“It is not too much to say that governments are now superseded by financial institutions... the efforts of those in control of financial policy are, primarily, if not entirely, concerned with making the world safe for bankers, rather than making the world safe.... the world cannot be made safe without removing the banker, painlessly or otherwise, form the commanding position which he now occupies.”
C.H. Douglas, The Monopoly Of Credit, 1932
One overlooked reason for today’s bailout mess and economic-financial crisis stems from the private control of credit and money creation, as well as the more recent creation of unregulated, unbacked, quasi-money instruments called derivatives and credit swaps - also created for profit by the big bank owners of the Federal Reserve.
A private “Federal” Reserve and its big bank owners are the main culprits and the root cause in the creation of inflation and depression - via expansion and contraction of money supplies. The business cycle, and its magnified boom-bust periods, is then largely a creature of monetary policies geared to private interests, with little or no public interest imput. Who lends, to whom, for what purpose, at what cost, and who has a say in the process?
Private banks are in the business of creating debt-money and interest and fee income. There is no public interest per se in this process. In any case, for years before securitization emerged loans were more local and held by community-based lending institutions. As a consequence, more oversight and concern for these loans and their security were in play.
With the advent of securitization of bank loans, and their sale to pension funds and foreign investors, a process was created whereby the banks could continually exceed their traditional capital and fractional reserve requirements by selling loans to Wall Street. For this reason, banks became less concerned with the quality of loans given that they could be packaged and sold – often with bogus and bought credit ratings provided by Wall Street.
In this way lending expanded beyond reason and the quality of loans and their security continued to drop. This applied in spades to the home loan market, where securitization and implicit taxpayer guarantees made it possible for banks to get loans off their books and continue to make loans, fees, and interest beyond reasonable limits. Add to this all the utterly parasitic loans made to speculators, hedge funds, and vulture capitalists busy wreaking havoc in the economy.
What else could we expect in a thoroughly privatized process in an era of deregulation?
Also, the very process of debt-money involves the “magic” creation of loan money “out of thin air” via credits to customer accounts. At the same time, the total sum of interest which will become due is not created.
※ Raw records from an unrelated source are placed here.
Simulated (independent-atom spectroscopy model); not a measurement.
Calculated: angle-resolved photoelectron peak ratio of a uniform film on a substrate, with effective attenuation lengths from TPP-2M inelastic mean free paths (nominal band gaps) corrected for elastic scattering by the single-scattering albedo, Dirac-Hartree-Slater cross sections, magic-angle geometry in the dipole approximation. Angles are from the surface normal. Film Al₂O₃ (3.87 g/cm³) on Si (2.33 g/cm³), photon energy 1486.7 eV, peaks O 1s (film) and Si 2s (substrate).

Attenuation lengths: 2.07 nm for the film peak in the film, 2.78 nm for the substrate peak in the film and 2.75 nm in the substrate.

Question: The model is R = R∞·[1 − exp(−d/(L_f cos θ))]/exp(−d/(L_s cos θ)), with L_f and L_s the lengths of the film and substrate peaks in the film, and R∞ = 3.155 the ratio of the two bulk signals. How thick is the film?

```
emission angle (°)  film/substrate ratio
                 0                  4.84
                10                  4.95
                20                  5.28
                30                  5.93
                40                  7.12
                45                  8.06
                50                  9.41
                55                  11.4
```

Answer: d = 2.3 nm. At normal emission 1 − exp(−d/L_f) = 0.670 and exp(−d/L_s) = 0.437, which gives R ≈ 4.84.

For this reason, private debt-money creation and interest-rate setting powers mean that, eventually, our assets flow to the big bank owners of the Fed as the economy cannot then generate enough profit to pay the interest costs. Debt then piles up and is either refinanced and loans extended (in perpetuity as with our goverment debt) or defaults begin to multiply and assets go back to the banks – in particular, those money center big banks who not only own the federal reserve but access its money at will.
Whither the public?
The absence of public interests in private money creation powers means, in this profit-seeking system, that lending and debt money creation continue until no more loans can be sold and banks retrench and a collapse follows. Exactly this dismal boom-bust depression dynamic, serving to exacerbate normal business cycles, is then built-in to the system as we know it. We can safely say, its the structure, stupid!
“This boom-bust economic cycle is totally unnecessary and is the fundamental cause of the inherent instability in our economy. It is due to too-rapid increases in the money supply due to deficit spending and then the multiplier effect of fractional reserve banking (described above) and to lenders greedy to take advantage of such a system that rewards lending with more and more interest revenue; followed by a too-rapid contraction of the money supply (such as we are experiencing now), necessary to combat the inflationary effects of the former phase, both the direct result of the Federal Reserve Act of 1913. We urgently need to reform this system that rewards greed and results in ever-increasing swings from boom-to-bust - destroying ordinary businesses and farms in the process. We need to repeal or fundamentally reform the Federal Reserve Act of 1913, and to replace it with a system that eliminates the ability of private banks to "create" and multiply money as loans.”
Patrick Carmack, The Money Masters
The real question is when, amidst these awful episodes in which the public is badly fleeced and made destitute, does the power of monetary policy shift to the public. When will the people regain the ownership of their central bank and monetary policy – if for nothing else then that being the price of today’s taxpayer bailout?